Support Vector Machine

scala
import smile.math.kernel.*

val kernel = new GaussianKernel(sigma = 1.0)

val model = svm(x, y, kernel,
  C      = 1.0,
  tol    = 1e-3,
  epochs = 1)

Decision Tree (CART)

scala
import smile.data.formula.*
import smile.model.cart.SplitRule

val model = cart(formula, data,
  splitRule = SplitRule.GINI,
  maxDepth  = 20,
  maxNodes  = 0,    // 0 = unlimited
  nodeSize  = 5)

Random Forest

scala
val model = randomForest(formula, data,
  ntrees      = 500,
  mtry        = 0,           // 0 = floor(sqrt(p))
  splitRule   = SplitRule.GINI,
  maxDepth    = 20,
  maxNodes    = 500,
  nodeSize    = 1,
  subsample   = 1.0,         // 1.0 = with replacement
  classWeight = null,
  seeds       = null)

Gradient Boosted Trees

scala
val model = gbm(formula, data,
  ntrees    = 500,
  maxDepth  = 20,
  maxNodes  = 6,
  nodeSize  = 5,
  shrinkage = 0.05,
  subsample = 0.7)

AdaBoost

scala
val model = adaboost(formula, data,
  ntrees   = 500,
  maxDepth = 20,
  maxNodes = 6,
  nodeSize = 1)

Discriminant Analysis

scala
// Fisher's Linear Discriminant
val model = fisher(x, y, L = -1, tol = 1e-4)

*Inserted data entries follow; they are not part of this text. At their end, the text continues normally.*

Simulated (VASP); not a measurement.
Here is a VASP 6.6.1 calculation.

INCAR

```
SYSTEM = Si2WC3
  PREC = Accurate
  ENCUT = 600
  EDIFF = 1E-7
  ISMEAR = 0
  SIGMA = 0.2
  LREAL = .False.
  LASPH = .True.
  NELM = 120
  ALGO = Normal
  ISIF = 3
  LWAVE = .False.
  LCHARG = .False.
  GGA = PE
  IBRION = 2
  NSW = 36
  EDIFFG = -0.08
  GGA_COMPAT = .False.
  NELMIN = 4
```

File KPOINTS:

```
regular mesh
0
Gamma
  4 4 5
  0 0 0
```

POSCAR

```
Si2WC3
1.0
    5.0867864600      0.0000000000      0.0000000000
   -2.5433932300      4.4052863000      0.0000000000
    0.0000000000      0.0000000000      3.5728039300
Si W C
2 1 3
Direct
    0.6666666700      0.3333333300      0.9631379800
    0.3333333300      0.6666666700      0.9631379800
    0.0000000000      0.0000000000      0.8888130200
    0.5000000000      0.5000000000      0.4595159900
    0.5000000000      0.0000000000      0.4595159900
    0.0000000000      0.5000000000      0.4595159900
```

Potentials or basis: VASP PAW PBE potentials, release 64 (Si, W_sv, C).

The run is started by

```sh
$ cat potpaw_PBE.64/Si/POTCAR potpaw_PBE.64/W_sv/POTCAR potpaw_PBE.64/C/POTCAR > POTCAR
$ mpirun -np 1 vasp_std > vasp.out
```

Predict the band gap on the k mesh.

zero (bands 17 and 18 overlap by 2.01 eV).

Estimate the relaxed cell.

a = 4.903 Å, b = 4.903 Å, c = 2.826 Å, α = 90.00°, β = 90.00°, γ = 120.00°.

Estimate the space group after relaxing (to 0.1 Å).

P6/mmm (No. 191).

// Linear Discriminant Analysis
val model = lda(x, y, priori = null, tol = 1e-4)

// Quadratic Discriminant Analysis
val model = qda(x, y, priori = null, tol = 1e-4)

// Regularized Discriminant Analysis (blends LDA and QDA)
val model = rda(x, y,
  alpha  = 0.5,       // 0 = LDA, 1 = QDA
  priori = null,
  tol    = 1e-4)

Naive Bayes

scala
import smile.classification.DiscreteNaiveBayes

// Document classification with add-k smoothing
val model = naiveBayes(x, y,
  model  = DiscreteNaiveBayes.Model.MULTINOMIAL,
  priori = null,
  sigma  = 1.0)

// General form with continuous distributions
val model = naiveBayes(priori, condprob)

Multiclass Wrappers

scala
// One-vs-One (K*(K-1)/2 binary classifiers; max-wins voting)
val model = ovo(x, y) { (x, y) => svm(x, y, kernel, C = 1.0) }

// One-vs-Rest (K binary classifiers; highest confidence wins)
val model = ovr(x, y) { (x, y) => svm(x, y, kernel, C = 1.0) }

Both ovo and ovr accept any trainer function (Array[T], Array[Int]) => Classifier[T], expressed as a curried Scala lambda.


Regression

Import smile.regression.*.

Linear Models

scala
import smile.data.formula.*
import smile.regression.*

// Ordinary Least Squares
val model = lm(formula, data,
  method    = OLS.Method.QR,  // "svd" or "qr"
  stderr    = true,
  recursive = true)

// Ridge Regression (L2 penalty)
val model = ridge(formula, data, lambda = 0.1)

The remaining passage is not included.